Saturday 16 December 2023

Tutankhamen


Today we went on the longest day trip ever. The rep sold it as an easy way to get back from the cruise in Luxor to our hotel on the Red Sea.

He said it would be one hour at the airport, one hour flight, a tour of the Egyptian Museum and the pyramids then a quick flight to Hurghada and back in time for dinner.

Did it happen like that? Well we are in Egypt, land of over promises and surprise deliveries.

In reality, the pick up was 7am, three hours before our flight, but we were in Cairo by 11.30am and raring to go. Of course, we had to wait for some reason and then there was a mutiny on the coach when he said that lunch would be at 5pm. He averted a mini crisis by buying felafels for breakfast for everyone, and then we got to the museum.


It was quite empty and we saw all of Tutankhamen's treasures. 

The incredible gold sarcophagus and death mask are in a separate room where no photos are allowed, but we took photos of everything else.

The photo above is of the jars that store his lungs, stomach, intestines and liver, ready for him to use again in the afterlife.

His heart was put back in to his body and is in his mummy which is still in his burial chamber in the Valley of the Kings, and his brain was thrown away. (This is all standard practice for dead Pharaoh's)

This is his gold chair with a beautiful footstool painted with pictures of his enemies, so that he was crushing them under his feet.

So many other amazing things filled this crumbling and run down building, but this was a favourite - 4,500 year old life size models of the brother and sister in law of Pharaoh Khufu who built the biggest and first pyramid in Giza.

Speaking of Giza, that is where we went next. It is a only a few miles from the museum and right on the edge of the city, but since we last visited they appear to have put a new road in so that you arrive from the direction of the desert, and it gives the effect of them being a away from modern civilisation.

There are also camels everywhere, but get on them at your peril.

We were all desperate to get closer, but the tour guide was also desperate for us to go on horse and carriage rides to an even better viewpoint! He managed to get a couple of people to do this (probably disappointed about his lack of commission), and then he took the rest of us down for some free time.



For such a long day, we didn't get much time, but we have been here twice before and there are only so many photos that you can take of unbelievably enormous triangles in the sand.

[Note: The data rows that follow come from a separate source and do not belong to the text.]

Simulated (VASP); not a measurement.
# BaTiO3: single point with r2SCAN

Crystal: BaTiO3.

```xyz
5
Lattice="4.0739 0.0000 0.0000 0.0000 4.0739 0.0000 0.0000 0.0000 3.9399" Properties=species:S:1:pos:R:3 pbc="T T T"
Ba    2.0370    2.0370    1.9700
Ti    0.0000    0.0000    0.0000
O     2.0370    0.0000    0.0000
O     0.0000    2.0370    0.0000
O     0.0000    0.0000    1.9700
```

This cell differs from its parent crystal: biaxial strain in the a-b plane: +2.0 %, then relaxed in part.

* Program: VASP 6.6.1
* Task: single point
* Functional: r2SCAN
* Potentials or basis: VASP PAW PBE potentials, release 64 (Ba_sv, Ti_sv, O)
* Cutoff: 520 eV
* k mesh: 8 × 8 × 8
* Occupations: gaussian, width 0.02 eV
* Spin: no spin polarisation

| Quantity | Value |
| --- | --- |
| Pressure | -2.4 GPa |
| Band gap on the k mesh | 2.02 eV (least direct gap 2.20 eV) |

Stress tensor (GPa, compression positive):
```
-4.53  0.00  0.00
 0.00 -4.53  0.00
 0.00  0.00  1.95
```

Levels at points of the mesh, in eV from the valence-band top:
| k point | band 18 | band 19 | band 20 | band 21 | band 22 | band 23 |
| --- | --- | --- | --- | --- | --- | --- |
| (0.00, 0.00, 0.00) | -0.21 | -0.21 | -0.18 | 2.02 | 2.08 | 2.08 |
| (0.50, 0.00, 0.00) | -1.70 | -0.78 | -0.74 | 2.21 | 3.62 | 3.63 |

By this time the tour guide was getting frantic as the whole pyramid site closes at 5pm and we hadn't got to the sphinx yet. Another new road has been built past the side of it and no one is allowed to park on it. However everyone did, and the police were constantly blowing whistles to try to move everyone on.

Our guide also said that the police try to close the site early every day, and actually we had to leave at 4.30pm.

It was a shame as the sun was going down and we could hardly see the magnificent creature because of the glare.

After that we had a late lunch followed by a trip to a papyrus workshop. Our guide had then run out of things to do, so he took us to the airport where our flight wasn't until 11pm, and not 6pm as promised.

We eventually got to our hotel at 1am, but what we saw the only remaining Wonder of the World, and Tutankhamen, and experienced Egyptian organisational skills.